Buttermilk Pancakes From Scratch
Buttermilk Pancakes From Scratch are fast, easy & delicious and the perfect choice to make for Mother’s Day breakfast. If you have never made pancakes from scratch, here’s your golden opportunity to impress your family! Make Buttermilk Pancakes From Scratch your go-to recipe to produce light, fluffy golden pancakes with a slight crispy edge that are better than any mix and just as quick and easy.
You may be thinking, but Laura, I can whip up pancakes from a mix by just adding water and they are fine. You would be right: they would just be fine…not GREAT! Why even buy pancake mix? Convenience. We have been convinced that a mix is faster, but that is not entirely true. Pancakes are fast no matter how you make them. Why save one or two minutes with a so-so mix when you could make AMAZING pancakes your family will talk about and request again and again?
To make Buttermilk Pancakes From Scratch, you need several ingredients you already have in your pantry: flour, sugar, baking powder, baking soda, salt, and vanilla. The other ingredients are eggs, butter, and buttermilk, plus butter or oil for greasing the skillet or griddle. Vanilla extract is not typically used in pancakes, but I promise you it will make a huge difference in the flavor. Along with buttermilk, these two ingredients together make these pancakes stand out from all others.
If you don’t have buttermilk, you can make your own, but I highly recommend buying buttermilk. It’s a fantastic flavor and moisture enhancer for baking cakes, biscuits, breads, or as a milk replacement in just about any baked item, plus salad dressings, fried chicken marinade, and more. It will not go to waste. If you need to make your own buttermilk, simply add one tablespoon of apple cider vinegar, regular vinegar, or lemon juice to a one cup liquid measuring cup. Fill the cup with milk to measure one cup. Let sit for a few minutes to let the acid do its magic.
I love making different pancake variations: chocolate chip, blueberry, strawberry. All of these are simple to make with this recipe. I will do another post soon for additional pancake flavors of pumpkin, banana, banana chocolate chip, apple cinnamon, and sourdough, which were all flavors my family loves. But until then, impress your mom by making these amazingly simple and delicious Buttermilk Pancakes From Scratch for Mother’s Day. Let me know what you think. Enjoy!

Buttermilk Pancakes From Scratch
Ingredients
- 2¼ cups all purpose flour
- ¼ cup sugar
- 1½ teaspoons baking powder
- 1½ teaspoons baking soda
- 1 teaspoon kosher salt
- 2 large eggs
- 1 teaspoon vanilla extract
- 3 tablespoons melted butter
- 2½ cups lowfat buttermilk
- butter or vegetable oil to brush on skillet or griddle
Instructions
- Warm oven to 200 degrees.
- To a large bowl, add flour, sugar, baking powder, baking soda, and kosher salt. Set aside.

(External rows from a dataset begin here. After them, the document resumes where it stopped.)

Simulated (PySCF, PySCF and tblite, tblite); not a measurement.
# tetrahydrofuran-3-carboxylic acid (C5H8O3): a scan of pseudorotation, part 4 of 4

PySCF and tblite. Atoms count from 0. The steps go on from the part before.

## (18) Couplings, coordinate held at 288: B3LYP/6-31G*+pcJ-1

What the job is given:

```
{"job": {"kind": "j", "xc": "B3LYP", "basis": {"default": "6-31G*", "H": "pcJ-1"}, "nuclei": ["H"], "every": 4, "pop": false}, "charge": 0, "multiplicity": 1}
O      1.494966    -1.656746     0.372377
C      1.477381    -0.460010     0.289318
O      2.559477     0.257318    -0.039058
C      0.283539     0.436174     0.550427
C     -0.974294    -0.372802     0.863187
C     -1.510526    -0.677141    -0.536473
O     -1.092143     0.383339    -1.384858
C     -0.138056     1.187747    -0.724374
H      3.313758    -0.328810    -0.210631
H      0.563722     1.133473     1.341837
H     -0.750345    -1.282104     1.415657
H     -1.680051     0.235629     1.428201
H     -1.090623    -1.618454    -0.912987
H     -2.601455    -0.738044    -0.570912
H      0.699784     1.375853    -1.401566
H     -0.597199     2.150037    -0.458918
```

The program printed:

- In medium bowl or 4 cup measuring cup, add eggs and vanilla.

- Whisk eggs and vanilla. Add melted butter.

- Add buttermilk to egg mixture. Whisk into dry ingredients just until most of the dry ingredients are moistened. Some lumps will remain and that is exactly what you want. Do not overmix!

- Let batter sit while you heat skillet or griddle to medium high or 375 degrees.
- Test skillet or griddle for proper temperature by dipping your fingers in water and flicking the water on the heated surface. The water drops should dance around when fully heated. Brush skillet or griddle with butter or oil.

- Use a ⅓ cup measuring cup to pour batter onto hot, greased skillet or griddle. Adjust measuring cup size to preferred pancake size.

- Cook on first side until edges appear dry with many bubbles on surface.

- Flip pancake and cook for about another minute or until underside appears golden brown. Gently lift the pancake edge to check for doneness.

- Transfer cooked pancakes to baking sheet and keep warm in the oven while you make remaining pancakes. Be sure to add more butter or oil to the skillet or griddle for each new batch.

- Meanwhile, warm your favorite syrup.

- Tiny, microwave safe pitchers are great for warming and serving syrup. They look rather elegant with little effort.

- Serve warm pancakes with butter and syrup or fruit and whipped cream.

NOTES
- Mix dry ingredients the night before and cover. Add remaining ingredients when ready to make pancakes.
- Make Chocolate Chip pancakes by adding a teaspoon of mini chocolate chips to the top of a freshly poured pancake prior to flipping.
- Make Blueberry or Strawberry pancakes by adding a sprinkling of fresh or frozen blueberries or chopped fresh strawberries to the top of a freshly poured pancake prior to flipping.
- Store pancakes covered in the refrigerator for up to five days. They reheat beautifully in the toaster.
Make Your Own Buttermilk
- Add one tablespoon apple cider vinegar, white vinegar, or lemon juice to a one cup liquid measuring cup. Fill remaining cup with milk to measure one cup. Let stand a few minutes for the acid to transform the milk into buttermilk.